(Bloomberg) -- Treasury investors see more room for gains than losses in the short term as US inflation is expected to show underlying price growth in the economy is slowing. 

With Treasuries already trading at the weakest levels of the year, banks including Wells Fargo & Co. posit that a big move is more likely in response to a benign inflation reading than a hot print later Wednesday.

Traders have been reducing their expectations for Fed cuts in recent weeks and swaps currently favor two quarter-point reductions this year. A softer inflation print could shift the balance back toward three.

Mohit Kumar, strategist and chief economist for Europe at Jefferies International, said the risks are tilted toward lower rates and higher risky assets, particularly if the reading for inflation is in line, or lower, than the 0.3% that’s forecast.

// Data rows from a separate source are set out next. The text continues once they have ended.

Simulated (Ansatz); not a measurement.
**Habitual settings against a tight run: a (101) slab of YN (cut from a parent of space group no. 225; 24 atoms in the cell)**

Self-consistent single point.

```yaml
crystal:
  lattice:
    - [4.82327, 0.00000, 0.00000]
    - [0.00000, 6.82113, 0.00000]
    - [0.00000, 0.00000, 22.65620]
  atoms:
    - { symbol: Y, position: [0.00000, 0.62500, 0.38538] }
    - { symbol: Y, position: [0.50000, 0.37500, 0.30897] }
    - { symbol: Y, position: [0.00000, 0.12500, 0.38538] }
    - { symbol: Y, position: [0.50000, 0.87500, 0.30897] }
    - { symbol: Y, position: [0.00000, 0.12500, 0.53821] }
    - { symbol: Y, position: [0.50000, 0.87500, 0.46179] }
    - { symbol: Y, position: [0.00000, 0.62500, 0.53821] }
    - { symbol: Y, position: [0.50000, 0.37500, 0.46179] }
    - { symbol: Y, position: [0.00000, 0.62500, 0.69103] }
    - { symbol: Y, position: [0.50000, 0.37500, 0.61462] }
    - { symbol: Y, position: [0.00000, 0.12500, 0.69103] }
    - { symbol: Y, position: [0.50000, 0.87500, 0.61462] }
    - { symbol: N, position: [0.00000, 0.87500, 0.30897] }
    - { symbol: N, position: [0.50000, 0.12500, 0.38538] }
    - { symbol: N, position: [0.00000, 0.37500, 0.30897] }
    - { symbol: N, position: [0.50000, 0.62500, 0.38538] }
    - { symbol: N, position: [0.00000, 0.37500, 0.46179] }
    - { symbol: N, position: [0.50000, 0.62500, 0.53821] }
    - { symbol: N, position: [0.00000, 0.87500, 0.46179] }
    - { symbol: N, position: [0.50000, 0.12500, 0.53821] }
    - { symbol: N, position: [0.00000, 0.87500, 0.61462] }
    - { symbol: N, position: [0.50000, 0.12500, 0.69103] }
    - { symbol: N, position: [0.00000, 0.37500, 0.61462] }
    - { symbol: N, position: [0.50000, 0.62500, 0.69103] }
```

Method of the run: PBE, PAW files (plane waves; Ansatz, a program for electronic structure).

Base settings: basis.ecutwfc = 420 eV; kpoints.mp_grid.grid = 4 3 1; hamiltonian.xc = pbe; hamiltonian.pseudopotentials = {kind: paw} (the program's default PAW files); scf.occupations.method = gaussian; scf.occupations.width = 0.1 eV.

“Only if we get a sizable miss to the upside — 0.5% month-on-month or above — that we could see a sustained selloff in rates and risky assets,” he said.

Positioning indicators also suggest the market is vulnerable to a so-called short squeeze. CFTC data shows funds that use borrowed money to amplify returns increased short positions in the Treasury futures market for the first time in two months.

JPMorgan Chase & Co.’s latest client survey shows a rise in short positions that left clients net neutral — as opposed to net long — for the first time in almost a year as of April 8.

Still, market reaction to key data is rarely straightforward. Treasury auctions on Wednesday and Thursday have the potential to mute any reaction, and yields are close to levels that investors are targeting as the entry point for establishing new long positions.

Jefferies’ Kumar is expecting rates to drop over the medium term and is looking to buy five-year Treasuries if the yield rises above 4.45%. It was around 4.36% on Wednesday morning.

Investor interest in buying at higher yield levels may keep the 10-year Treasury rate — which peaked Monday at 4.46% — from topping 4.5% for the first time since November in the event of higher-than-expected inflation, RBC Capital Markets strategist Blake Gwinn wrote in a Tuesday report. 

There remains “some uncertainty as to whether would-be dip buyers get cold feet on any break of 4.5%,” Gwinn wrote.